Wow, did I mess up the white balance on the image above. I am almost ashamed to put this image into this post but I thought someone might learn from my mistakes.
A few things about my white balance settings before I go on to explain the tungsten blue mess I created above.
For the most part I use Auto White Balance for my white balance mode on my Nikon D200 (OK, almost always)
I find that using auto white balance most often gives me the color tones I saw when creating the image
I do on occasion change my white balance (on purpose) if I feel I need to due to lighting condtions.
But I do screw up on occasion. On the day I took the White Ibis image above the action had been hot and heavy earlier in the morning and I am not sure when it happened but some how when I was changing settings for my ISO I must have fumbled with my fingers and also changed the white balance from auto to “tungsten”. I’m usually fairly confident about my exposures so I wasn’t looking at the LCD when the image previews came up on the screen. I was paying attention to my shutter speed and aperture while looking through the viewfinder but wasn’t looking at the control panel on the top of my D200 or I might have noticed that I wasn’t using auto white balance.
Live and learn though. I drove home, uploaded my images to my computer and began to preview them for culling. When I came across the first image after the white balance change I wondered what the heck had happened!
All I can say at this point is that I am very glad I shoot all of my images from my DSLRs in RAW format because I was easily able to get the white balance to where it needed to be to so that the image looked like the scene I saw through my viewfinder in ACR (Adobe Camera Raw).
Screen shot of ACR white balance adjustment tool
In ACR’s first screen on the right hand side there is a drop down next to “White Balance” where you can select different white balances. For my ibis image I selected “Daylight” because that gave me the look of the frame I remember seeing through my view finder. Additionally you can use the “Tempertaure” slider, going left towards darker blue adds cooler temps, going right in the yellows adds warmer tones.
Yes, I messed up the white balance on my Ibis image but ACR helped me to correct it and I didn’t have to delete the file.

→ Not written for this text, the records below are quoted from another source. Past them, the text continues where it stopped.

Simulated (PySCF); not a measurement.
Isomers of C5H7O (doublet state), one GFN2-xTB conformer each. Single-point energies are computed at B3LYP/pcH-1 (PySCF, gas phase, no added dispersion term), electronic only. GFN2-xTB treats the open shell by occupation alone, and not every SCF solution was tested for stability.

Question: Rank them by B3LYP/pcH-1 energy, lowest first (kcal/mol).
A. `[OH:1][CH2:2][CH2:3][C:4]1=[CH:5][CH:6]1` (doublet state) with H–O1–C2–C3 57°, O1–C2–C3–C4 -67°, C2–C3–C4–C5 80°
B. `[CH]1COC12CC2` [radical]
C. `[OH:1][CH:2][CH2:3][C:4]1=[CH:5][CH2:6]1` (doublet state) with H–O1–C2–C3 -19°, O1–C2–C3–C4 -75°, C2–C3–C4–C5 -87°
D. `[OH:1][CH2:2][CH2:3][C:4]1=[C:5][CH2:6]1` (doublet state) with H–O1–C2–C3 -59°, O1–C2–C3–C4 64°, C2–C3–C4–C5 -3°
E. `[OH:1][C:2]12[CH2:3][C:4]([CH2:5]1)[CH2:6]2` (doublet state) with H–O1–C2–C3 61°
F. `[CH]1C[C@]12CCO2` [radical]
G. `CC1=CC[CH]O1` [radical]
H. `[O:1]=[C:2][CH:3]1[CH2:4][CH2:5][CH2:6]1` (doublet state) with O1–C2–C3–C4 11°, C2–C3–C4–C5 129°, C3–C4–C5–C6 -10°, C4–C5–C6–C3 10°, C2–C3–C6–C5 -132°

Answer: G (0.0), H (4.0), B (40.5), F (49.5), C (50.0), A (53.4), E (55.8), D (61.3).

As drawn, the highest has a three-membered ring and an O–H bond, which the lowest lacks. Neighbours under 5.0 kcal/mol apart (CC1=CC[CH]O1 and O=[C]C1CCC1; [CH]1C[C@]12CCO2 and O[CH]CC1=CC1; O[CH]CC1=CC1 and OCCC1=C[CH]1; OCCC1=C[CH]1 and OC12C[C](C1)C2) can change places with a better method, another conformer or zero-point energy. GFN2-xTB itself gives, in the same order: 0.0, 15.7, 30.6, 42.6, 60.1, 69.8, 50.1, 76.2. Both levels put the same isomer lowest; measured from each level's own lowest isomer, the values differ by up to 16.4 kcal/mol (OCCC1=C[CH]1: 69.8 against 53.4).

The image above more accurately represents the color of the ibis and the sky on the day I created this photo. The whites don’t have a unnatural blue cast and the sky is no longer a garish, unbelievable blue. The whole image has been improved by simply and easily adjusting the white balance.
After my experience with screwing my white balance up that day I had to make a note to myself to remember to check my white balance setting on the camera. And I don’t feel nearly as silly for messing it up in the first place.
PS: I edit all of my images in Photoshop I don’t know how to correct white balance in Lightroom or any other photo editing programs.